For the rest of the film the poor girl must have suffered an embarrassment that probably haunts her still, thirty-odd years later. She continuously swept back her hair and shot glances up at the ceiling and down at the floor, while her mother wept beside her.

The aftermath was not forgiving. I recall one of her letters containing in block capitals the line “OH WHY ARE YOU SO IMMATURE”. From the perspective of middle age, it might seem easy to forgive one’s inner teenager for the occasional blunder. After all, I did not send the Five Hundred riding into the Valley of Death. Why, then, are we drawn back, years later, into that torture chamber of teenage disgrace, to re-live moments that still have the power to make our cheeks burn and to eviscerate our painfully acquired years of self-esteem.

By contrast with her accusation of immaturity, I can recall one other moment that occurred towards the end of our year-long proto-romance. We were walking down Clare Road again, this time in the evening with a livid sunset before us. I was describing this sunset in poetic terms and she said to me “You sound just like an old man”. There is an innocence in youth that sometimes opens a clear channel to a source of wisdom that usually comes at the end of life.

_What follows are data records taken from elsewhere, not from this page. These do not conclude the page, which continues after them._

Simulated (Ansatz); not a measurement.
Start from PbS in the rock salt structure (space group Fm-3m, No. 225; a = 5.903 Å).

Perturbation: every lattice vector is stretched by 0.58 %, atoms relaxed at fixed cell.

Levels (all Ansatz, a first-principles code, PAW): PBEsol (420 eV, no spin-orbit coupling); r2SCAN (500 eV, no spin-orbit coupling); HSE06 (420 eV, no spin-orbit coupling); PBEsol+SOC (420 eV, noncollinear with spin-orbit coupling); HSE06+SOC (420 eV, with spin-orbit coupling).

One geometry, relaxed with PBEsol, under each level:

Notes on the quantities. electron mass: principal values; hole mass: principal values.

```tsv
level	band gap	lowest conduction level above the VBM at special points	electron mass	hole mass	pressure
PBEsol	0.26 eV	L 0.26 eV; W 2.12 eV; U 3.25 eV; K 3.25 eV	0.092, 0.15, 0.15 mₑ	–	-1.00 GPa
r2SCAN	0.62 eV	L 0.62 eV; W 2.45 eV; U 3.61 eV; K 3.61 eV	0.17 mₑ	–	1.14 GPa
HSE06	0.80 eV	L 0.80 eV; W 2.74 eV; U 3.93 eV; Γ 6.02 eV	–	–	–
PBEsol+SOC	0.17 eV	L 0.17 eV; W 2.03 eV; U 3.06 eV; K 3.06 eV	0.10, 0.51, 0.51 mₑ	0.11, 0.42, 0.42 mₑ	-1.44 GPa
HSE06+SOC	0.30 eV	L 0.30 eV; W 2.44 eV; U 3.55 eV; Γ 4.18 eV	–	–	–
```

We met once more a few years later. She was working in a bank and wore a plain golden ring on her finger. There she was, at the counter, darkly majestic in her early twenties. We had coffee later and I was reminded of an early BBC production of “1984”, in which Winston Smith (played by Peter Cushing) meets Julia in a café some time after they have both been tortured and taught to love Big Brother.

We sat in that café together for the last time, two lovers who had never loved. She had followed the intransigent rails of social and religious expectations. I was in a post-university limbo experimenting with music, not yet willing to take up the Yoke, and far from discovering a virgin forest where people beyond the system lived in ecological freedom and harmony. The impulse to love had perhaps been the most natural thing we had experienced in those days of uniforms, didactic education and social conditioning. Our bodies had felt something authentic but were never able to actualise the impulse. The old school ties were a bit too tight, and love had been strangled at birth through an absence of guidance and an immaturity born of the highest middle class principles. We sat there like two butterflies which had failed to breach the walls of their chrysalises.

And I sailed with the tide in the morning.